Fast gettimeofday(2) and clock_gettime(2)

[Bruce Evans]

On Thu, 7 Jun 2012, Konstantin Belousov wrote:

> On Thu, Jun 07, 2012 at 01:00:34PM +1000, Bruce Evans wrote:
>>
>> tc_windup()'s close in succession are bugs, since they cycle the timehands
>> faster than they were designed to be.  We already have too many of these
>> bugs (where tc_setclock() calls tc_windup().  I didn't notice this
>> particular problem with it before).  Now I will point out that version
>> 2 of your patch adds more of these calls, apparently to get changes to
>> happen sooner.  But in sysctl_kern_timecounter_hardware(), such a call
>> was intentionaly left out since it is not needed.  Note that tc_tick
>> prevents calls to tc_windup() more often than about once per msec if
>> hz > 1000.
> No, I did not added more tc_windup calls. I added a recalculation
> of the shared page content on the timecounter change, which is not
> the same as tc_windup() call. This is exactly to handle a disable
> of usermode rdtsc use when kernel timecounter hardware changes.

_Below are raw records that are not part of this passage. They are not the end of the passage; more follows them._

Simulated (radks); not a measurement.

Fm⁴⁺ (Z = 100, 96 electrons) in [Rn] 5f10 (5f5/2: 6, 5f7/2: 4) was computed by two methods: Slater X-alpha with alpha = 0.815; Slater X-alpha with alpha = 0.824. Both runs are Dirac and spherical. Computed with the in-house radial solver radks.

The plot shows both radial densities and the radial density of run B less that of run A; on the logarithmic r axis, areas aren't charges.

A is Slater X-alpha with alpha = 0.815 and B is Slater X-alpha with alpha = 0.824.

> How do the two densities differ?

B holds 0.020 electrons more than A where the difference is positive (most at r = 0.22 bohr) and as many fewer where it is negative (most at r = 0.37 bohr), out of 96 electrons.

Oops.  I saw a parameter named tc_windup and didn't look too closely
at the event handler for this.  Please use a slightly different name.

Frequent updates of the shared page may cause the same too-fast cycling
as frequent calls to tc_windup().  Are event handlers rate-limited?
If not, then someone changing the timecounter hardware from a loop
in userland could cause similar problems to a settimeofday() loop.
Both are privileged operations so this is not a large problem, but it
is a stress test that should pass.

>>  [jhb wrote]
>>> There was apparently another issue with version 2. The bcopy() is not
>>> atomic, so potentially libc could read wrong tk_current. I redid
>>> the interface to write to the shared page to allow use of real atomics.
>>
>> Timecounter code is supposed to be lock-free except for some time-domain
>> locking.  I only see 1 problem with this: where tc_windup() writes the
>> generation count and other things without asking for these writes to
>> be ordered.  In most cases, the time-domain locking prevents problems.
> In fact, on x86 the ordering is strong enough that no barriers are needed,
> this is why the problem goes unnoticed so far.

Only the x86 write ordering is clearly strong enough (see another reply).

Bruce